Fears over new leak at Chernobyl spark plea for radiation shield

 

Fears that the destroyed nuclear reactor at Chernobyl could collapse and again leak deadly radiation have prompted European agencies to seek hundreds of millions of pounds to fund the construction of a vast steel building to encase the site.

As the 25th anniversary of the worst nuclear accident in history approaches, there is a funding shortfall of €740m (£631m) for projects to build a "shelter" over the destroyed reactor and to safely store nuclear fuel from the other nuclear reactors at the site.

The new shelter for the destroyed reactor is being funded by the European Union and the European Bank for Reconstruction and Development in co-operation with the Ukrainian government, but European officials say they urgently need countries to pledge money for the project, which is under way but underfunded. They hope that a conference in April, ahead of the anniversary of the disaster, will see governments donate the missing funds.

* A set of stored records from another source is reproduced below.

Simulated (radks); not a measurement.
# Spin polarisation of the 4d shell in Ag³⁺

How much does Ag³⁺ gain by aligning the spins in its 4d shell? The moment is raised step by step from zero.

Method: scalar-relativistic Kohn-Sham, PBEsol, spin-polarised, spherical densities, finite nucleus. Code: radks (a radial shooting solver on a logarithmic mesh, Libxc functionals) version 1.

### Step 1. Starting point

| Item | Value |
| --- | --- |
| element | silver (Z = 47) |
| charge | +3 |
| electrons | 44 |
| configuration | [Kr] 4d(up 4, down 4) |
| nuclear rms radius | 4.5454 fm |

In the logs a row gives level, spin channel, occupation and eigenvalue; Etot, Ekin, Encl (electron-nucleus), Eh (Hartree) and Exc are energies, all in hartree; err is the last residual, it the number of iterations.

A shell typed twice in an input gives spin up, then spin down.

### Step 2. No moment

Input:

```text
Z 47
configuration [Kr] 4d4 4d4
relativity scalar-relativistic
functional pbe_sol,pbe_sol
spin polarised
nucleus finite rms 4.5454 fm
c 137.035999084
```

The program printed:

Jean-Paul Joulia, the head of the EU's Nuclear Safety Unit, said during a visit to the site last week that the EU had contributed about €500m to various projects at Chernobyl, more than half of that for the new shelter. The alliance is now hoping that individual European governments, and Russia, will stump up more cash for the project.

The explosion at Chernobyl's Reactor Number Four occurred on 26 April 1986. About 30 people were killed instantly, and it is estimated that another 4,000 died prematurely in the aftermath, while many more still suffer health effects from the radiation. In the months after the accident, a "sarcophagus" of concrete was hastily erected over the destroyed shell of the reactor, with many of the workers involved being subjected to life-threatening doses of radiation to get the work done.

In recent years, the structure has become extremely unstable, with experts warning that if it collapses, a catastrophic amount of radiation could be released into the atmosphere. Stopgap stabilising work on one of the walls of the sarcophagus has reduced the chances of collapse and extended its life by around 15 years, but this might not be enough to prevent a disaster.

"Even after the stabilisation activity, there's still potential for the partial or complete collapse of the object shelter," said Laurin Dodd, the head of the Shelter Implementation Plan at Chernobyl. "It's only once we get the new structure in place that we can say it's safe."

The new shelter will be the largest moveable structure ever built, and one of the world's biggest buildings, at over 108 metres high, 257 metres long and 164 metres wide. Work on the shelter has already begun in an area adjacent to the reactor; when it is finished, it will be slid into place, completely encasing the old reactor.

Even today, there is a 20-mile "exclusion zone" around the Chernobyl power plant where inhabitation is prohibited. The other reactors at Chernobyl remained in use until 2000.

Mr Dodd said that once the shelter was in place, work would begin using cranes and other automated technology to dismantle the old reactor inside. He said human intervention would be kept to a "strict minimum" but admitted that some people would nevertheless be subjected to dangerous doses of radiation. The new shelter is designed to be safe for 100 years.